Monday, March 4, 2013

“Was Wittgenstein Right?”

The philosopher Paul Horwich on Ludwig Wittgenstein:

[T]he usual view these days is that his writing is self-indulgently obscure and that behind the catchy slogans there is little of intellectual value. But this dismissal disguises what is pretty clearly the real cause of Wittgenstein’s unpopularity within departments of philosophy: namely, his thoroughgoing rejection of the subject as traditionally and currently practiced; his insistence that it can’t give us the kind of knowledge generally regarded as its raison d’être.

Was Wittgenstein Right? (New York Times)
[It must be a good thing I didn’t go to graduate school in philosophy: Wittgenstein is one of the key figures in the life of my mind.]

comments: 5

MK said...

I am sure that this is not the reason (nor even any of the reasons). If it were, then Kant or Nietzsche, whose works are just aa much attempts to show that the kind of knowledge sought by most philosophers is impossible, would not be taught either.

Michael Leddy said...

Is there another reason you would suggest?

MK said...

Intellectual fashions change just as much as hem lines. What is not popular today may be popular again tomorrow and vice versa.

I don't know anyone who considers Wittgenstein self-indulgent, which does not mean of course that there are people who feel that way.

The paper strikes me as rather naive and self-indulgent, in any case. I cannot take seriously someone who says in all seriousness: "The singular achievement of the controversial early 20th century philosopher X was to have discerned the true nature of Western philosophy."

On a less serious note, when I was a graduate student in the early seventies, some people would make the following observation: "Wittgenstein advised all his students to abandon philosophy. All the good ones took his advice." This can be turned into a second reason. There is a lack of good and exciting work on Wittgenstein today. That's why he fell out of fashion.

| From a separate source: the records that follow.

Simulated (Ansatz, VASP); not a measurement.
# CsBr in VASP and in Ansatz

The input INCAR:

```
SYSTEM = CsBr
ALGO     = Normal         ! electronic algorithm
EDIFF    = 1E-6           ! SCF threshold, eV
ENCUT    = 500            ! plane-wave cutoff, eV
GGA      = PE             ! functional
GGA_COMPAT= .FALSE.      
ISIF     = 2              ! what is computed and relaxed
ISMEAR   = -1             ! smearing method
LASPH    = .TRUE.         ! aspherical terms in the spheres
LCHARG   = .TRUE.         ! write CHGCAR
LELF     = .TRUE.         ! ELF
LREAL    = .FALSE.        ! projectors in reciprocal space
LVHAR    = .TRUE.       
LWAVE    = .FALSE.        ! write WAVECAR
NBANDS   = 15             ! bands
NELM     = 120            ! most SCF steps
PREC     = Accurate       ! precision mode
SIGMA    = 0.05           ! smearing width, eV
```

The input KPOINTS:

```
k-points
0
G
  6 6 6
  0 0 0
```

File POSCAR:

In my judgment, the article in the New York Times reconfirms this in its naiveté.

MK said...

To use a Wittgensteinian distinction: it's one thing to tell people that Wittgenstein is more important than he is taken to be and quite another to show that he is. Horwich succeeds in showing only that he seems to have nothing important to contribute on the latter.

Sorry ... But I could not resist.

Michael Leddy said...

For me, Wittgenstein is a great model of intellectual inquiry. Concepts with blurred edges, family resemblances, language games, meaning as use — those ideas have been tremendously useful to me.

Your observations remind me of what happens in English departments, as writers and their works come in and out of focus.